Life in Bangalore was terribly hectic. Tarana went completely off-schedule and refused to nap during the day. And also got upset at being passed around too much so would scream blue murder at being carried by anyone else except me. All in all, I spent most of my awake time feeding, bathing or putting one or the other of the kids to sleep.

Thankfully, while Ayaan wouldn’t allow anyone else to feed or bathe him, he was quite happy to go off gallivanting with various members of the family. Jai took him to the park behind the house twice a day, he went out for a dosa breakfast, was despatched to a neighbour’s house to play with their grandkids and most fun of all, he visited the gingerbread house and giant Christmas tree at the Leela Galleria. The life-size gingerbread house actually had cookies and other treats stuck to the walls that could simply be plucked off and eaten. And eat he did! You know that new research that says that sugar doesn't make kids hyperactive? Well, that day I had a boy with a sugar high on my hands that proved otherwise!
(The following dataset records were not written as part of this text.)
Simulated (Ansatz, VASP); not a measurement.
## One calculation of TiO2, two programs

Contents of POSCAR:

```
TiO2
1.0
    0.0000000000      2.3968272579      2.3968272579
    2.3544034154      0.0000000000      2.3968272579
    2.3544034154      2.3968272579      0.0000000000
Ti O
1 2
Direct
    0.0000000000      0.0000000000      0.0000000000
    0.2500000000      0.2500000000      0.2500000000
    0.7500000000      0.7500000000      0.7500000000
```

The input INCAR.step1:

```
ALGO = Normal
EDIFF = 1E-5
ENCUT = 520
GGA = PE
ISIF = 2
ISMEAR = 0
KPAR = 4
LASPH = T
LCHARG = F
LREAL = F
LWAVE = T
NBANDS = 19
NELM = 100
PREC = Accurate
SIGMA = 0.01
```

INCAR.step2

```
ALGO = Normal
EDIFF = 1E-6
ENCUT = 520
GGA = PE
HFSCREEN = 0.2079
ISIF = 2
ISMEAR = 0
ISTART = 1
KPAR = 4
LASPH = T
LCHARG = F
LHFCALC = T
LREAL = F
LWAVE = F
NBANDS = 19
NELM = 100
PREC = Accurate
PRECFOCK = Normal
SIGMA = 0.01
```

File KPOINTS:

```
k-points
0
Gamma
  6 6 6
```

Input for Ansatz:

With the noble intention of involving Ayaan in the Christmas preparations, my father-in-law recruited his help in putting up the Christmas tree. The first task was to get the tree and ornaments down from the loft so Ayaan was airlifted to the loft where he spent a merry fifteen minutes passing stuff down. After that, he started to lose interest and had to be removed from the scene when he started wielding the branches as a weapons to swat stuff/people with and kicking the ornaments around. After the tree was finally put up in spite of his help, he had a great time spraying a can of fake snow on the tree. He did a pretty thorough job of it and I don’t envy the person who has to clean the tree and ornaments of all the gunk.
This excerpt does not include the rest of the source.